We also filmed the Newcastle show. Randa had insisted on a hairdresser at each venue. It was the one night that Randa didn’t like her hair! I was in fear of her refusing to be filmed. But she was completely professional and put on an excellent show which is now available on DVD! – Sold out now.
The next morning we set off to Southport. As we were loading the bus, the borrowed shisha got dropped and smashed! Back to square one. I rang ahead to Southport and arranged for Anne to locate one there. As ever, the journey took longer than planned so we went direct to the theatre. It is a gorgeous Victorian theatre – old and plush. A 450 seater and the show was sold out. Unbelievably, the changing rooms were down 2 floors – I felt for the dancers having to run up and down to change. While the band were checking the sound on stage, I was amazed to find Randa, Kazafy and Hebba laid out on the dressing room tables, apparently fast asleep. Randa told me that she learnt to sleep anywhere when she travelled with the Reda Troupe. Even more bizarre – she and Kazafy recognised Southport – they had been before when they both danced with the Reda Troupe – what a co-incidence. I had never been to Southport before – it was a first for me!
It was a fab show, getting tighter and more together all the time. Because of the distance from the dressing rooms, we had to stretch the numbers in-between costume changes a bit to give dancers the chance to get there and back. The audience were great. In Southport, our Tannoura, Sayed Amar, went down particularly well. They had never seen anything like his whirling dervish act before. Part of what makes the Farha tour so special is the mix of oriental, folklore & traditional dance. In the UK it is rare to see male dancers within the world of belly dance. To have Mohamed Kazafy with his strong saidi & playful semsamiya not to mention his fabulous duet with Yasmina was just a joy to watch. But also to have Sayed Amar, professional Tannoura, whirling dervish, was spectacular bringing a whole new dimension to the show.

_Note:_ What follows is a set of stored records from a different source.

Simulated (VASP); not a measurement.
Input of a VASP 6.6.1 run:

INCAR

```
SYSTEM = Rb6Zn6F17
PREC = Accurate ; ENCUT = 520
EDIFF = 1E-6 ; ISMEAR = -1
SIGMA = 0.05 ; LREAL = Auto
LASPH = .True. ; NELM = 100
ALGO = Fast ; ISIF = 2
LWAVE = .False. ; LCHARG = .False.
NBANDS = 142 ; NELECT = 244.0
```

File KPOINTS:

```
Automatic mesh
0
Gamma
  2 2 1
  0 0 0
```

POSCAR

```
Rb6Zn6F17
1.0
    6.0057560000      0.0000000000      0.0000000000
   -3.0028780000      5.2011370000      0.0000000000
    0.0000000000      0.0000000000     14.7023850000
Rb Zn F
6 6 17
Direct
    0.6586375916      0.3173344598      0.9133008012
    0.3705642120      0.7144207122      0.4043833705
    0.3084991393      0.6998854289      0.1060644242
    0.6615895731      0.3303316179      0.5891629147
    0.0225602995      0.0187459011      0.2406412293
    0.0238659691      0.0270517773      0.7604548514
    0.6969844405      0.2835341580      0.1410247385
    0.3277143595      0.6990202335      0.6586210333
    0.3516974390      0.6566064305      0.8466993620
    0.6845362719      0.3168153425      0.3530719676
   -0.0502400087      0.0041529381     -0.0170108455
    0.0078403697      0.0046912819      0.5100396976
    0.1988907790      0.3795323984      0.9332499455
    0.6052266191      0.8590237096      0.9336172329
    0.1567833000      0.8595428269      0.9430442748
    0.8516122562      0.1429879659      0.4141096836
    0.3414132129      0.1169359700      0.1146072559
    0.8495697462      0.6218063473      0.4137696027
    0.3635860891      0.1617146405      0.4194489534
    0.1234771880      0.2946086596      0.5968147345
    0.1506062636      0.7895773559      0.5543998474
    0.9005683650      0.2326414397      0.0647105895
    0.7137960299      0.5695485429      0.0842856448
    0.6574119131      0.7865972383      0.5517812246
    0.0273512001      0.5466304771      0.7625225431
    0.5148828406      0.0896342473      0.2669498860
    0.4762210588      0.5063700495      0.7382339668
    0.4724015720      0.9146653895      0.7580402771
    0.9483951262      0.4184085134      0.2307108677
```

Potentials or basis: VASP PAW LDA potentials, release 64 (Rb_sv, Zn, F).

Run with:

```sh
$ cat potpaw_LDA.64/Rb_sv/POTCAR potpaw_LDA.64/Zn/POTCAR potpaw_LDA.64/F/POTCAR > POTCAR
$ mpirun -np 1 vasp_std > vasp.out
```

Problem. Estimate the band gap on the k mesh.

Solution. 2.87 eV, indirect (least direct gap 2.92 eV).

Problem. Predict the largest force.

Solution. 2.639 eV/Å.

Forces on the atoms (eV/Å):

We packed up after the show and headed to the aptly named ‘Nile Hotel’. It was run by a Moroccan couple who were delighted to host the artists from the show. They were completely full – with us and dancers who had travelled to see the show. So happy that they put an after show party on for us. We arrived, exhausted, to loud music blaring out to the point of distortion. The whole experience had a very ‘down town Cairo’ feel to it. Our hosts were ready to party all night. Kazafy and Randa turned out to be real party animals and, much to the delight of the other guests, boogied till the early hours. I don’t believe our hosts went to bed at all! They stayed up dancing and chatting till the last guests went to bed then cleared up, got ready for breakfast and waited until we had left before collapsing themselves.
The bus was definitely very quiet on the journey to London as everyone tried to catch up on their beauty sleep. 2 nights in the same theatre to look forward to – sheer luxury. From an organisers perspective, good and bad. Good that we didn’t have to travel. Bad because London is so expensive. By now, the show was running itself – we all knew what was happening and, if not quite seamless, there were no major problems. Or so I thought. It is always dangerous to become complacent! Richard did a good job with the sound with conflicting directions from the band. Tabla player Youssry was developing blisters from playing so hard as he couldn’t hear himself in the monitors. Accordion player, Reda, had nearly sprained his wrist for the same reason. Richard said that one of the band members had told him to change the mix in the monitors so he had. It caused a few harsh words but Safaa placated everyone and Richard changed the mix in the monitors – all was well again.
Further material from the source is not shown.